Iconic Cherry Returns to Minneapolis

Iconic Spoonbridge and Cherry Returns to Minneapolis

(Minneapolis)  The iconic red cherry found in the sculpture garden of the Walker Art Museum has returned to its rightful place.  The cherry was in need of refinishing.   On November 15th, 2021 the Cherry was separated from the Spoon, taken down and shipped to New York to be refinished.

The sculpture called Spoonbridge and Cherry was created by Coosje van Bruggen and Claes Oldenburg.   And has been found in the Minneapolis Sculpture Garden since 1988.   In order to keep the cherry red, crisp, and glossy through all seasons, it requires a fresh coat of paint about every ten years.  The 1200 pound aluminum ball has been in New York under the care of Fine Art Finishes while the Spoonbridge base has remained without its iconic fruit.    The Cherry was last separated from the Spoon for restoration and re-painting in 2009.     

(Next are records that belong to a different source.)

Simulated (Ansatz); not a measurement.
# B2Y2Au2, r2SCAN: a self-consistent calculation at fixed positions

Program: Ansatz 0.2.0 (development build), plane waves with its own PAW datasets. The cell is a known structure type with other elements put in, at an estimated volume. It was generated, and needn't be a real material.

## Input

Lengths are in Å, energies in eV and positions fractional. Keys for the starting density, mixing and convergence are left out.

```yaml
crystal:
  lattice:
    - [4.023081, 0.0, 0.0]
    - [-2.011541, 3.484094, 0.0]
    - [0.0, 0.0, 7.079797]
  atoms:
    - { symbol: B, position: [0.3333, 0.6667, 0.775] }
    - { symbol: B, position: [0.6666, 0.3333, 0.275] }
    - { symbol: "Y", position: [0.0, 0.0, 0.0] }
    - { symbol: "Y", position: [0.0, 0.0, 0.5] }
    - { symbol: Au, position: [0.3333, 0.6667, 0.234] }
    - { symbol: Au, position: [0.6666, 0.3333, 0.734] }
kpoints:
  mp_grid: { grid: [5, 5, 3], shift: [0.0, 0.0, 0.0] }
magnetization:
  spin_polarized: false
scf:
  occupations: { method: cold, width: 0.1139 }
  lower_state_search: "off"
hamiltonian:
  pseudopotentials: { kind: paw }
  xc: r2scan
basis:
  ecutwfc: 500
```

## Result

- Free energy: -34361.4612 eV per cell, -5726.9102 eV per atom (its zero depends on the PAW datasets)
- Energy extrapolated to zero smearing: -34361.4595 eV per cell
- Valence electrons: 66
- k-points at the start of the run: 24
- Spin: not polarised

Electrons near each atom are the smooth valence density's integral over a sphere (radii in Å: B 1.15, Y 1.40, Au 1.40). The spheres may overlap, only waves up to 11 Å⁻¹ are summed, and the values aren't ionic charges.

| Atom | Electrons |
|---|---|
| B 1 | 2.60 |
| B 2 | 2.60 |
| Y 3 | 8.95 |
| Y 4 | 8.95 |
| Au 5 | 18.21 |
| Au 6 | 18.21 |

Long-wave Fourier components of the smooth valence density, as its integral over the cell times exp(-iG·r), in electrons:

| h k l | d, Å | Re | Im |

A Crane operator and workers reinstalled the cherry on Friday morning February 18th, 2022.

Iconic Cherry Removed    

Iconic Cherry Removed     Being Fixed at Fine art Finish        The Cherry returned to the Spoon


Since opening in 1988, the Minneapolis Sculpture Garden has become one of the Twin Cities’ most popular and acclaimed attractions. One of the largest urban sculpture parks in the United States, it includes four 100-foot-square quadrants containing works by leading modern and contemporary artists. Each of these “roofless rooms” are bordered by low granite walls and evergreen hedges that lead to a clearing surrounded by evergreens, which features the city’s adopted icon, Spoonbridge and Cherry, a sculpture specifically created for the space by Claes Oldenburg and Coosje van Bruggen. Anchoring the west side of the Garden is the Cowles Conservatory, which houses seasonal plantings and the sculpture Standing Glass Fish, by architect Frank Gehry. Another iconic work is the Irene Hixon Whitney Bridge, a 375-foot steel-and-wood footbridge designed by artist Siah Armajani, which spans 16 lanes of traffic and connects the Garden to Loring Park. The 1992 expansion of the Garden on its northern end was designed by landscape architect Michael Van Valkenburgh.